Bard of Malabar: The chronicler of our times
Radhakrishnan's literary oeuvre stands the test of time
A quarter century of Kerala’s social and cultural history spilled over into his pages. His quill marked one of the most trenchant of instruments that recorded the heart throbs of Malabar’s experience of modernity and fired the imaginations of Malayalies for many many decades. Novelist, science writer, journalist, social and cultural critic, film maker, C. Radhakrishnan is probably a worthy recipient of this year's Ezhuthachan Award instituted in memory of the progenitor of Malayalam language and literature. As one of the writers of the twentieth century, who with marked responsibility charted the passage of Malayalam language and literature into the twenty-first century, his literary oeuvre has shown a certain resilience that helps it stand the test of time.
His language is earthy, its music is colloquial and fresh, his prose is robust and organic, resonating with the myriad fragrances of this land, its vibrant cultural history. He records with precision and economy the trials and travails of some of the most crucial decades of social transformation in Kerala history. His novels like Ellam Maykkunna Kadal and Puzha Muthal Puzha Vare tell the tale of a land that slowly shifts pace into another era of new kinship ties, modern registers of individual and familial patterns, and new forms of labour and capital. The fading away of a matrilineal society, the agony and ecstasy of yielding to new ways of living, the angst of the self caught in acute social upheavals, are all gently captured by this writer, without once losing their irresistible paradoxes, the irony and pathos of the infinite tragedies and comedies that weave the magic of life. His novels are preludes to the angst of a lost generation, narrated in a clear and intense voice, resonating with an intimate tangibility that is at once poignant and evocative.
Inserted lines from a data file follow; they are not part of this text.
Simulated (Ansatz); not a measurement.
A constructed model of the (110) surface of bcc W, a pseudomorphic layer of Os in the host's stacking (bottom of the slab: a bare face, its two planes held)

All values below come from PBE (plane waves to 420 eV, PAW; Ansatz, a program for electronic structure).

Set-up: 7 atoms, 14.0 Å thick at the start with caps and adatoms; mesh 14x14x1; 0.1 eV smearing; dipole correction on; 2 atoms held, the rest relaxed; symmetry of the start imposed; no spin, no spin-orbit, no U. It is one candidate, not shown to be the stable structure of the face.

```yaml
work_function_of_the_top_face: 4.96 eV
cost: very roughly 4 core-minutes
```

However, with the passing of age and the exigencies of changing times he reinvented his literary muse to talk about ecological concerns, the need for a scientific spirit, and the necessity to bring in a critical rigour into the most creative of endeavours. He updated his literary idiom for the usage of a new generation, for newer and more pressing times. Spandamapinikale Nandi, Munpe Parakkunna Pakshikal among numerous other works intertwine private and public destinies, shaping a sense of our political unconscious. Even while revealing the current crisis within secular democracy, his fiction also weaves alongside it the utter vulnerability of the universal human condition. Every observation of C. Radhakrishnan’s has gone into the Malayali's social and literary imagination with the intensity and freshness of a new wave. He has honed Malayalam’s literary style, pushed the limits of its realism, enriched its dialogues, reveled in its vernacular idiom, and alerted his readers to the politicality of literature.
(The writer is Director, Centre for Cultural Studies University of Kerala)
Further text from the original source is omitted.